It seems a bit retro: in each episode, the curmudgeonly, old-fashioned Mr. Kim (Paul Sun-Hyung Lee) rams head-first into something about modern society that he doesn't understand.  In the first episode, it's gay people.

He refuses to allow a gay pride poster to be placed in his shop window, because why do gay people have to advertise themselves with a parade?  Koreans don't march down the street yelling "I'm Korean!"  If they're gay, why can't they be quiet, respectful gays?

I started to cringe, having heard this complaint a dozen times, even from gay people.  It is a standard homophobic misconception that gay pride is about proclaiming that you have gay sex rather than celebrating survival in a hostile world.

 Accused of being homophobic, Mr. Kim backtracks by offering a 15% discount to gay people during Pride Week. Through the rest of the episode, he decides who warrants the discount and who doesn't.

He tells Boy Toy (Alexander Nunez) "You're not gay, you're just pretending."  Boy Toy returns with a flamboyant friend as proof, but Mr. Kim merely asks him what his favorite movie was in college.  Caddyshack.  Straight.

But when a guy (Andy Yu) drops in to apply for a job, Mr. Kim offers him the discount.  He protests that he is straight, but Mr. Kim wink-winks "Sometimes it takes awhile for the gay to come out."

He does give the discount to a drag queen after a conversation about "Why you dress like a woman?"  She actually seems pleased by the question, and replies: "It feels comfortable.  It feels like home."

The episode was not exactly offensive, at least not offensive enough to turn off, but it made me uncomfortable.  It was like watching people talk about me behind my back.

No gay people appear, or are referenced, in any of the other episodes I sampled.  Evidently the gays were the problem of the week, and the show moved on:

A friend asks Mr. Kim to become a "wingman" on a double date.

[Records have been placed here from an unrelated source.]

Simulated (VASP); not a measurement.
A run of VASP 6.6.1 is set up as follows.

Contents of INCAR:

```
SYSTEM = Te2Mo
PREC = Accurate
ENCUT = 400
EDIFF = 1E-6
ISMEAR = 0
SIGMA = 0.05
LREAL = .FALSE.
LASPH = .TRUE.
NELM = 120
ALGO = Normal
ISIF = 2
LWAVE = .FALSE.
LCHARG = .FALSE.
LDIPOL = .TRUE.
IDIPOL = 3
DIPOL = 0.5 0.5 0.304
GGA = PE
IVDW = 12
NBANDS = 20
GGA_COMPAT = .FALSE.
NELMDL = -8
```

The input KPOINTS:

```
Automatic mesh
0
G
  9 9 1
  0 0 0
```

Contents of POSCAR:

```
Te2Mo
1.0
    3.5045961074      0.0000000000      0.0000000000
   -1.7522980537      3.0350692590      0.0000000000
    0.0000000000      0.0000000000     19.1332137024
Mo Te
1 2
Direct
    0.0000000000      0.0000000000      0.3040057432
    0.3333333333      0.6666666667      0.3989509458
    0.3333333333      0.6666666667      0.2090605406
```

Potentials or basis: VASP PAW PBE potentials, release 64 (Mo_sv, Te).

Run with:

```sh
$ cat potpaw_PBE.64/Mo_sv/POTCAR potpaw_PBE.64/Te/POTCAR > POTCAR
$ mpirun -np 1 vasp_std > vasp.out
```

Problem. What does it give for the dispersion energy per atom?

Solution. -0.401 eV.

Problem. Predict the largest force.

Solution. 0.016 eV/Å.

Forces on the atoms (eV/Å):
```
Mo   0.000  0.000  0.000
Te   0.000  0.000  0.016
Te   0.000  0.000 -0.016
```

A kid runs wild in the convenience store, and the mother refuses to discipline him.

Mr. Kim gets a crush on the new female pastor, and insists on not charging her for anything.

After the first few episodes, the convenience store was relegated to the B plot, while the primary plot involved the problems and relationships of the two Kim children:

Janet (Andrea Bang), a photography student at OCAD University, struggles to achieve independence by moving out, getting a job, and refusing to "marry a nice Korean Christian boy."  .

Jung (Simu Liu), who hasn't talked to his father in years, works at a car rental company, where he has a crush on his female boss.  He doesn't appear to own a shirt.

The writers play up Jung's hunkiness deliberately, as a remedy to the countless sexless Asian characters in media.

Simu Liu has also appeared in the play Banana Boys, about the stereotypes Asian Canadian men face,  such as "they are bananas (yellow on the outside, white on the inside)."

Other male characters include:

Kimchee (Andrew Phung, center ), a clownish slob, Jung's roommate, coworker, and bromantic life partner.

Gerald (Ben Beauchemin), their nerdish, self-depricating coworker, and eventually Janet's platonic roommate.

Terence (Michael Musi), another coworker at the car rental place, who Kimchee doesn't like.

Alex (Michael Xavier), Jung's childhood friend who briefly dates Janet.

Enrique (Rodrigo Fernandez-Stoll), a regular customer at the convenience store.

Alejandro (Mark Grazzini), who dates Jung's boss.

Roger (Kevin Vidal), who briefly dates Janet's friend.









Raj Mehta (Ishan Dave), who dates Janet.

Peter (Zach Smadu, left).  I don't know who he plays.  I just had trouble finding beefcake photos of the other actors.

I like the fact that the Canadian locale isn't closeted: this is definitely Toronto.  The scene where a guy tries to rob the convenience store with a knife instead of a gun made me want to move there.

But I don't like the exclusion of gay people from the universe, after the first "gay problem" episode.